Thursday, September 02, 2004

Back to work

I have a pretty simple job: teach Korean university students a little English. It's not an easy job, but it is short.

After a long summer vacation, I have just finished my first week of teaching the second semester. Today was the toughest. The engineering students, and I had three classes of them today, learn things in a more analytical way than language allows. At least, I sure hope they can learn something! Or that they have some reason for the blank stares they gave me today.

I am aware that the reason could be me. Still, on the first day, they should have some life in them.

Anyway, after work I relaxed with a visit to the local swimming hole. One of the advantages of living in a rural area is that there are a few places where one can really swim. The ocean beaches are out as the lifeguards get frightened when you are more than 5 m from shore. About halfway between my apartment and my university is a small dam and the upstream side is quite deep: 10 feet or so. 10 feet is a big deal on this river; most of it is naught but a foot deep. The deep stretch is long enough to allow a long swim. I went about 100 m upstream then swam back again. I'm blaming the current for being so tired after one lap. My swim-coaches would have laughed at a 200 metre swim. After, to explore, I switched my goggles for mask and snorkel and looked around. Two boys were collecting snails; after looking in their bag I kept going and found a freshwater crab. I think they're pretty rare; certainly it was the first I'd ever seen. It had a good warren of rocks to hide in so I couldn't watch it for too long.
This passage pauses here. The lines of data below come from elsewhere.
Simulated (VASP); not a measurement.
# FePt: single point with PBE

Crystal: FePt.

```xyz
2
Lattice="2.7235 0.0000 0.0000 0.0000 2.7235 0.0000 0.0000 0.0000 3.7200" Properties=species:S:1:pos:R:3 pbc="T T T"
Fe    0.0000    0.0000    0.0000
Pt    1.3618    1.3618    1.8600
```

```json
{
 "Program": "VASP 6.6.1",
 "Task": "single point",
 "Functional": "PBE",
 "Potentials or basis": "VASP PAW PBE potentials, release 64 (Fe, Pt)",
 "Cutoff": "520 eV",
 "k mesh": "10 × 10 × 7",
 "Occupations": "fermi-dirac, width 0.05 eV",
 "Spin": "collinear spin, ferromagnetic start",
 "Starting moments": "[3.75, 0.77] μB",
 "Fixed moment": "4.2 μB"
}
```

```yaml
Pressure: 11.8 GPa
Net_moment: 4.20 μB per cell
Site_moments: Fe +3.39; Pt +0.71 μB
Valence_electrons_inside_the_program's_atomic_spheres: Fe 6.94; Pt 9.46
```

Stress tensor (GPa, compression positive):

In Yesterday's post, I wrote about learning about Korean politics. I think I've changed my mind. The relocation issue - Making a southern region the political capital- is pretty weird.
In the Korea Herald I learned that the conservative party (GNP) leader

" ... Chairwoman Park Geun-hye apologized again for her party's
approval of the capital relocation bill last year, saying it stemmed
from political calculation. "

Later I see:

" The conservative GNP held the majority when it steered the
bill through. Later, in the April general elections, it lost the majority
to the liberal Uri Party. "

So, when they were in power, relocation seemed a good idea. Now that they aren't, it's a bad idea. Of course they lost the election when they tried to impeach the president so bad decisions seem to chase them around relentlessly.

I am still trying to find a subject to write about. Will this blog be a diary that I, for some strange reason, share with the world? Will I be able to write about politics as if I have a clue? Will this blog simply be a way to create a writing style of my own? I've decided to stop worrying about this and write about whatever I feel like. After ten or so entries I hope I see a common thread and I'll make that my niche. I'll loose an arrow and wherever it lands, I'll make that my target.

1 comment:

Anonymous said...

Hi,
Stumbled upon your blog when I typed "Korean" as the keyword at Bloglines' homepage.

I saw your photo and thought I saw Mike Myers ! ^-^

I'm learning Korean, so I envy those living in Korea, where they are surrounded by that language.